Forum Discussion

Altera_Forum's avatar
Altera_Forum
Icon for Honored Contributor rankHonored Contributor
14 years ago

what is the different between * and IP core multiplier

hi ,everyone ,i have a question about the mulitplier.

i am a newer in FPGA ,now , i wonder the different between the mulitplier

constusted by * in HDL and the one generated by Ip core ,what is the most important different between these two kinds of multipliers? the speed or any others? thaks

12 Replies

  • Altera_Forum's avatar
    Altera_Forum
    Icon for Honored Contributor rankHonored Contributor

    By any chance is the module you are testing this with at the top level? If so I suspect your input and output registers are being packed into the I/O. Either assign those inputs and outputs to virtual pins using the assignment editor or just shove a bunch of pipeline stages in front and after the multiplication in your HDL file. This will make sure you'll iscolate the multiplier from the I/O. So in other words do this:

    Register --> register --> register --> register --> multiply --> register --> register --> register --> register

    If this causes your timing problems to go away then don't worry, you won't need that kind of pipelining once you feed the multiplication with on-chip inputs and outputs (and if you do that means the surrounding logic could use some pipelining).
  • Altera_Forum's avatar
    Altera_Forum
    Icon for Honored Contributor rankHonored Contributor

    --- Quote Start ---

    By any chance is the module you are testing this with at the top level? If so I suspect your input and output registers are being packed into the I/O. Either assign those inputs and outputs to virtual pins using the assignment editor or just shove a bunch of pipeline stages in front and after the multiplication in your HDL file. This will make sure you'll iscolate the multiplier from the I/O. So in other words do this:

    Register --> register --> register --> register --> multiply --> register --> register --> register --> register

    If this causes your timing problems to go away then don't worry, you won't need that kind of pipelining once you feed the multiplication with on-chip inputs and outputs (and if you do that means the surrounding logic could use some pipelining).

    --- Quote End ---

    The full history is that I had a design with a signed 32x32 signed multiply working fine. That multiply was not at the top level.

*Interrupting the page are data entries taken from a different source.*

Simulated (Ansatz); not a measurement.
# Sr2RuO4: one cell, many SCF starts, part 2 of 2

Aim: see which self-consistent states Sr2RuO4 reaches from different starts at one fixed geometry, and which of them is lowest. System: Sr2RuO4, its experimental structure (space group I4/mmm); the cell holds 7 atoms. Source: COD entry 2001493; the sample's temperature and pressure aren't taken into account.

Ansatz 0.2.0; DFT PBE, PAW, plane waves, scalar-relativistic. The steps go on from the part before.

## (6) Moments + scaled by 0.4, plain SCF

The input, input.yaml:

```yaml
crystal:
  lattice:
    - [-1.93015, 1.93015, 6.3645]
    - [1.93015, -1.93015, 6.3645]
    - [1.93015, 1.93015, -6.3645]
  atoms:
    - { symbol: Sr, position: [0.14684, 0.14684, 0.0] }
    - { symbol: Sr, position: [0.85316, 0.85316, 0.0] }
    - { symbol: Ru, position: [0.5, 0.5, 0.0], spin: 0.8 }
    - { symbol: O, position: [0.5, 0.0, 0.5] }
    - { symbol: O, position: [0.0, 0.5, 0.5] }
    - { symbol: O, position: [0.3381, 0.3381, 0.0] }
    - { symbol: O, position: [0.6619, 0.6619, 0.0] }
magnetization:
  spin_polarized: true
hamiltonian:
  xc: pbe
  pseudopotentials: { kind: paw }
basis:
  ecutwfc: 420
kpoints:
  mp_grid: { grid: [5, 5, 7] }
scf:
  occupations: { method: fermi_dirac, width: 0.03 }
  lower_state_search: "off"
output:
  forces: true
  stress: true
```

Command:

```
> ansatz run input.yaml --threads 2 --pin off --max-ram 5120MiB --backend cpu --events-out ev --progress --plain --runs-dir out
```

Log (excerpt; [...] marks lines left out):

    Then, Quartus updated to 11.0 and that existing design suddenly failed timing by a huge margin. The failing paths were mostly through the 32x32 multiply. Fmax dropped from 100 MHz to 60 MHz. I tried rebuilding the design in 10.1 and it went back to 100 MHz. Long story short: Altera said they found the problem and it's a bug in 11.0.

    They didn't give a workaround, though, so I've been experimenting in the hopes that I can get code that will always meet timing while still being portable. Sadly, no amount of extra pipelining has brought the design back to the Quartus 10.1 fmax in Quartus 11.0.

    The fmax numbers from my last post were all based around top-level modules, though. I will try adding the extra registers like you mentioned to see if the numbers change.

    Update: Adding three additional series registers to both inputs and three additional series registers to the output increased fmax for both "*" and the Quartus II template code, but only by about 4 MHz.

    So now it's up to ~180 MHz for lpm_mult vs ~94 MHz for code.